John Doyle Construction Limited (in liquidation) v Erith Contractors Limited

Case reference: 
[2020] EWHC 2451 (TCC)
Monday, 14 September 2020

Key terms: 
Adjudicators' decisions; Corporate insolvency; Enforcement; Final accounts; Security; Summary judgments

The case was a claim for enforcement of an adjudication decision by way of summary judgment. John Doyle Construction Limited(“JDC”) were in liquidation and had been since 2013. In August 2016, the liquidators for JDC contacted Henderson & Jones Limited (“Henderson Jones”) whose primary business was described by one of its directors as “…to purchase legal claims from insolvent companies…”. The liquidators and Henderson Jones entered into a Deed of Assignment on 8 December 2016 with the intention that JDC’s claims under an agreement with Erith Contractors Limited (“Erith”) would be assigned to Henderson Jones. JDC’s claim in the adjudication related to its Final Account for hard landscaping works performed prior to the Olympic Games in 2012. The adjudication was commenced on 22 January 2018, which led to an award in JDC’s favour of approximately £1.2 million.   

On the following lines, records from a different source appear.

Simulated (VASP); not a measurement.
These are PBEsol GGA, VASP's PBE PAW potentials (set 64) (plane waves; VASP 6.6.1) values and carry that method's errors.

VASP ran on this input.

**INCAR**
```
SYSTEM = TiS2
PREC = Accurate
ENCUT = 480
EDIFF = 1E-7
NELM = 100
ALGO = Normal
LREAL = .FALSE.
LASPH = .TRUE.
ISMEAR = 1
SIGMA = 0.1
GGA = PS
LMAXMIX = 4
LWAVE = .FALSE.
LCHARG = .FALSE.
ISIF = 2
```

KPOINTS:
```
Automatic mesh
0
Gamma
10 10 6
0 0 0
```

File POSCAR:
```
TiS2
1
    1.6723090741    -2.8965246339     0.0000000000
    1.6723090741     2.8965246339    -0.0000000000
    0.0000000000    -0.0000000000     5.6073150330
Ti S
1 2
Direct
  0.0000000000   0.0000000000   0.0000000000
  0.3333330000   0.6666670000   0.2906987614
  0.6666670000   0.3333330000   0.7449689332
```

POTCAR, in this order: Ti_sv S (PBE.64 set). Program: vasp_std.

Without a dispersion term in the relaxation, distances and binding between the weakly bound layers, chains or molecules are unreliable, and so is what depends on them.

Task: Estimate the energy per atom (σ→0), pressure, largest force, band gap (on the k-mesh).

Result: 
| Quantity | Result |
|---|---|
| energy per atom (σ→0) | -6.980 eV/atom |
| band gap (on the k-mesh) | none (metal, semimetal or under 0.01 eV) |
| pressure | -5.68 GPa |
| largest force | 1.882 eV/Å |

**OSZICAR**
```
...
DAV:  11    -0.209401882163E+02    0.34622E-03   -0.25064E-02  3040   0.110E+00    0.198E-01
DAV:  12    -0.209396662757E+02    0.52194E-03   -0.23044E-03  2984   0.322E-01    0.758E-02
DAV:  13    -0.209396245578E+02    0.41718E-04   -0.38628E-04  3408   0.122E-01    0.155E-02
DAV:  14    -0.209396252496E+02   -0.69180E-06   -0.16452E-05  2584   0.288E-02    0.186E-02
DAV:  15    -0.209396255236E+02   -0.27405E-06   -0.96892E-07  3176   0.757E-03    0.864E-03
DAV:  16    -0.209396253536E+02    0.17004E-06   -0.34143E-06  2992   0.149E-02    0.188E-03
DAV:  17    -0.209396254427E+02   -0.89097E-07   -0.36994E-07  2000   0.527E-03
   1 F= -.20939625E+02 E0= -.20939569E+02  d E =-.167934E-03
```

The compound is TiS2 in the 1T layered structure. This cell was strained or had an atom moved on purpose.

Mr Justice Fraser set out the principles to be applied when considering an application for summary judgment on an adjudication decision in favour of a company in liquidation. These were:

  1. Whether the dispute in respect of which the adjudicator has issued a decision is one in respect of the whole of the parties’ financial dealings under the construction contract in question, or simply one element of it.
  2. Whether there are mutual dealings between the parties that are outside the construction contract under which the adjudicator has resolved the particular dispute.
  3. Whether there are other defences available to the defendant that were not deployed in the adjudication.
  4. Whether the liquidator is prepared to offer appropriate undertakings, such as ring-fencing the enforcement proceeds, and/or where there is other security available.
  5. Whether there is a real risk that the summary enforcement of an adjudication decision will deprive the paying party of security for its cross-claim. 

The key issue in this case related to the final point. JDC sought to rely on two security mechanisms as demonstrating that this issue should be resolved in its favour. This was (1) what was said to be a draft letter of credit from Henderson Jones’ bankers and (2) an After The Event (“ATE”) insurance policy. 

Mr Justice Fraser did not consider that a letter of credit was available. Instead, a letter of intent from Henderson Jones’ bankers had been provided, which essentially promised that a letter of credit would be provided once Erith had paid the sums owed to JDC. In addition, the Judge held that the payment arrangement with regards to obtaining the letter of credit was contrary to the terms of the ATE policy. The Judge did not consider that the security arrangements offered by JDC were sufficient; they did not place Erith in a similar position to the one which it would be in were JDC solvent. Mr Justice Fraser held that there was a real risk that summary enforcement would deprive Erith of its right to have recourse to the company’s claim as security for its cross-claim and the application for summary judgment was refused. Following the Judge’s conclusion, JDC’s argument for a stay of execution was dismissed. 

The Judge emphasised that his conclusion did not mean that no company in liquidation could ever achieve enforcement of an adjudicator’s decision. If adequate undertakings had been provided, they would be powerful points in a claimant’s favour on such an application. 

The case is significant as it highlights the issues which need to be considered by insolvent companies when seeking to enforce adjudication decisions. The case underlines the importance of procuring adequate security mechanisms when making such an application.